Alright, with these preliminaries out of the way, let's get started. We're going to work in a first-order language $L=\{<,f,g\}$, where $<$ is a binary relation symbol and $f,g$ are unary function symbols. Our first-order sentence will express the following:

1. $<$ is a strict partial order, and incomparability under $<$ gives an equivalence relation; from hereonout call this equivalence relation $E$.
2. $<$ respects $E$; in other words, if $E(x,y)$ holds, then for every $z$ we have $x<z$ iff $y<z$ and $x>z$ iff $y>z$. [Note that, by definition of $E$, this means that $<$ yields a well-defined strict total order on the equivalence classes of $E$, wherein the $E$-equivalence class of $x$ is smaller than the $E$-equivalence class of $y$ if and only if $x<y$.]

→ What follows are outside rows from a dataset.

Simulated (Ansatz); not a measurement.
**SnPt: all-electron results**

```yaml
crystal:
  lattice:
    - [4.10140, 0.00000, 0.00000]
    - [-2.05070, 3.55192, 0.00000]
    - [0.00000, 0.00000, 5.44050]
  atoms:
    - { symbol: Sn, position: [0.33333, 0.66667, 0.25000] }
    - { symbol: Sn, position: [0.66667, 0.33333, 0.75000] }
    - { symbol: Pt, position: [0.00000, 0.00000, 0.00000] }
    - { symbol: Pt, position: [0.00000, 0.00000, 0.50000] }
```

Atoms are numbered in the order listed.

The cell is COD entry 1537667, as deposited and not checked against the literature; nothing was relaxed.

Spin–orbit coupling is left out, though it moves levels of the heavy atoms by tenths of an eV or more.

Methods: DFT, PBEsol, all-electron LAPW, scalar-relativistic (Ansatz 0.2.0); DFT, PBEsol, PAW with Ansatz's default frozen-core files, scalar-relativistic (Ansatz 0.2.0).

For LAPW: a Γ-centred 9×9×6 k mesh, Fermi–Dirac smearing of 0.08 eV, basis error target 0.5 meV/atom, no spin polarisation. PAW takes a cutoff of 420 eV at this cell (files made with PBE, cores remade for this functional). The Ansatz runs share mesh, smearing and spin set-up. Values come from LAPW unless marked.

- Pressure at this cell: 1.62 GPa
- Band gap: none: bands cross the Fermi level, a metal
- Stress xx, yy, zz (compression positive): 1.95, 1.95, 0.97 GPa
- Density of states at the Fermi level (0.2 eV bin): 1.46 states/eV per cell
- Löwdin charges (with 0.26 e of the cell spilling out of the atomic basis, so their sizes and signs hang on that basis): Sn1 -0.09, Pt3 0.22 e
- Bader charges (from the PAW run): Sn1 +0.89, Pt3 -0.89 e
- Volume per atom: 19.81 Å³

3. The first three classes of $E$ under $<$ have sizes $2$, $1$, and $2$, respectively, and every other class of $E$ has size greater than $2$.
4. $f,g$ act as the identity on the first equivalence class of size $2$, and $f$ acts as the identity on the equivalence class of size $1$.
5. $f,g$ are injections.
6. For every $x$ not in the first equivalence class of size $2$ or the equivalence class of size $1$, $f(x)$ is a $<$-successor of $x$. For every $x$ not in the first equivalence class of size $2$, $g(x)$ is a $<$-successor of a $<$-successor of $x$.
7. For every $y$, if the equivalence class of $y$ has size greater than $2$, then exactly one of the following holds: (i) $y$ lies in the image of $f$ and (ii) $y$ lies in the image of $g$.

Now, fix a finite model of the axioms above, and enumerate the $E$-equivalence classes in this model under the ordering $<$ as $X_0,X_1,\dots,X_k$. Then the axioms first tell us that$|X_0|=2$, $|X_1|=1$, and $|X_2|=2$. They then tell us that acting as $g$ on $X_i$ and acting as $f$ on $X_{i+1}$ gives a bijection $X_i\cup X_{i+1}\to X_{i+2}$ for each $0<i<k-2$, whence $|X_{i+2}|=|X_i|+|X_{i+1}|$. Hence $|X_i|=F_i$ for each $0<i\leqslant k$, and so, by the observations in the first paragraph, we are done.